Ships taking part in Exercise Kakadu 2018 have sailed out of Darwin to begin the sea phase of the Royal Australian Navy’s regional exercise.
Kakadu is split into three phases; a harbour phase, a Force Integration Training (FIT) and finally a free-play phase. The sea phases are designed to provide participating nations the opportunity to operate in a challenging maritime training environment.
Once outside Darwin Harbour, the ships separated into three multi-national task groups and will now undertake a range of activities, including live fire exercises and aircraft operations.
Royal Australian Navy Commodore Warfare, Commodore Ivan Ingham, said the activities are aimed at promoting greater levels of regional military cooperation, confidence and capabilities.
“Taking part in these large-scale warfare exercises at sea gives navies the opportunity to become familiar with each other’s procedures, communications and capabilities,” Commodore Ingham said.
“There are 27 nations taking part in the exercise, some for the first time, and by the end of the sea phase we should have significantly increased the levels of cooperation between our navies.”
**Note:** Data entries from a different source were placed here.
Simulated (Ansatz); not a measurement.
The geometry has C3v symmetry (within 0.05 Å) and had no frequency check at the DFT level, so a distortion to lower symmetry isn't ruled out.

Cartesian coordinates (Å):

Commodore Ingham embarked in the Japanese Ship (JS) Sazanami, taking the opportunity to interact with the ship’s crew first-hand. He was extremely impressed with the excellent organisation and efficiency of the ship, commenting on the strong sense of pride and identity on display.
JS Sazanami is in a task group with HMAS Stuart as well as with ships from Canada, New Zealand, Malaysia, Thailand, the US and India.
Kakadu will finish in mid-September with a post-exercise debrief to share lessons learned and to farewell participating nations.